Adam Levin: They call it Malware, they call it that and what that means is that if you click on something you shouldn’t and it’s oftentimes it can be just a picture that was sent by someone you thought was a friend.
Jill Schlesinger: Or thought have a good sense of humor.
Adam Levin: That’s true.
Adam Levin: It will contain malicious code. This code will then crawl into your computer and turn your computer into a transmitter which means that every time you go to your bank or your credit union or your stock broker and you enter in an account number as well as putting your password, somebody in the Ukraine or some place close there to suddenly, gets all your information. So it’s very, very important to make sure your computer is protected as possible.
The second thing is we know that American Press always says don’t leave home without it but the corollary to that is don’t leave home unless you’ve left a bunch of your credit cards and debit cards home. If you go out, don’t take more than one ATM or debit card.
Jill Schlesinger: No, you don’t need to have your entire life with you all the time.

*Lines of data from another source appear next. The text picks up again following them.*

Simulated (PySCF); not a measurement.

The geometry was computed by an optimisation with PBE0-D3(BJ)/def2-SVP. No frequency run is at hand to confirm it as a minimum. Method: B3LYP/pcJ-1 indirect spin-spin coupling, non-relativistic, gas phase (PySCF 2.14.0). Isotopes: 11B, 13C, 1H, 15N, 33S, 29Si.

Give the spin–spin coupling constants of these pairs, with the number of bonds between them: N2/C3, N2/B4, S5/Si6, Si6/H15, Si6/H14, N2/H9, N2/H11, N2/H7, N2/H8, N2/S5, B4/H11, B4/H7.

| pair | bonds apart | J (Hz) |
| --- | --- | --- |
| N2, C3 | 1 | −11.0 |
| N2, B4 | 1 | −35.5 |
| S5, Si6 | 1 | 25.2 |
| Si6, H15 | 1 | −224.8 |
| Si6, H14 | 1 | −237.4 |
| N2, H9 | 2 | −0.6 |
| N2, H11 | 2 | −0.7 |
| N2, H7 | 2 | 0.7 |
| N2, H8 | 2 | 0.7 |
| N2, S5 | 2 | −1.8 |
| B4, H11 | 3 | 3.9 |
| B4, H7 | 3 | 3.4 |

Adam Levin: No, you don’t and don’t take 48 credit cards with you because first of all.
Jill Schlesinger: You don’t have 48 credit cards for God’s sake, okay sorry just a moment of sanity there.
Adam Levin: There you go, but what you need to do is first you should have been reserved because if your credit card or debit card gets lost or stolen you immediately have an alternative as opposed to having to wait a few days to take out and it be replace.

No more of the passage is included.